Updated on March 12, 2023
A mutual fund which invests its assets in stocks of different companies based on its objective and certain other parameters is called an Equity Fund. An equity fund is a good option for investors who want to take exposure in stock markets and are looking for long term wealth creation through capital appreciation. Equity fund is managed by professional fund managers with expertise in this field and tries to generate better returns for the scheme and in turn, the investors. The fund comes with some level of risk as its gains are linked to the market performance of stocks it invests in.
What are the types of equity funds?
Equity funds can be broadly categorised as:
a. Large Cap Funds
b. Mid Cap Funds
c. Small Cap Funds
d. Large & Midcap Funds
e. Multi Cap Funds
What are the benefits of Equity Funds?
Equity Funds come with certain benefits to investors like:
1. Diversification – Equity funds invest in a diversified portfolio across market capitalization, which helps in reducing the risk.
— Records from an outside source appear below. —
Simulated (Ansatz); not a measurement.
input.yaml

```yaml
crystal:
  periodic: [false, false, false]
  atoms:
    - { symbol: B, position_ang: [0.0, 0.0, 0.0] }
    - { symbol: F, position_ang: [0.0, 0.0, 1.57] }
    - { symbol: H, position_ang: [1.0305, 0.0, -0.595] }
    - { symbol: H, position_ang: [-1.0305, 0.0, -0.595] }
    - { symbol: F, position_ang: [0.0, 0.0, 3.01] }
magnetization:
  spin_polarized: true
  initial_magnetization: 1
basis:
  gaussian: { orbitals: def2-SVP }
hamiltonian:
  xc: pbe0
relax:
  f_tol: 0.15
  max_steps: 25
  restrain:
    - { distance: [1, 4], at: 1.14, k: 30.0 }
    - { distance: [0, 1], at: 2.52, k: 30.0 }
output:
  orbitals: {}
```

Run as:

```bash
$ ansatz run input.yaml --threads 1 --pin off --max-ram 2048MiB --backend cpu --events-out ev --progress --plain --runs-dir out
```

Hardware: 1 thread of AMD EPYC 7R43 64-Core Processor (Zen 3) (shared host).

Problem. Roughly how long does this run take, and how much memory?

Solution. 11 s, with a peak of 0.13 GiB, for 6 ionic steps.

2. Better returns – Equity funds give investors an opportunity to earn inflation beating returns in the long term
3. Professional Management – Equity fund managers are constantly tracking opportunities in the market and monitoring the fund performance
4. Convenience – Investors can invest online/offline and also use facilities like SIP/SWP with easy entry and redemption options
How are equity mutual funds taxed?
If Equity fund is held for 12 months or more, Long Term Capital Gains (LTCG) tax will be applicable @ 10% (beyond INR 100,000 per FY). In case the fund is held for less than 12 months, Short Term Capital Gains (STCG) tax will be applicable @ 15%.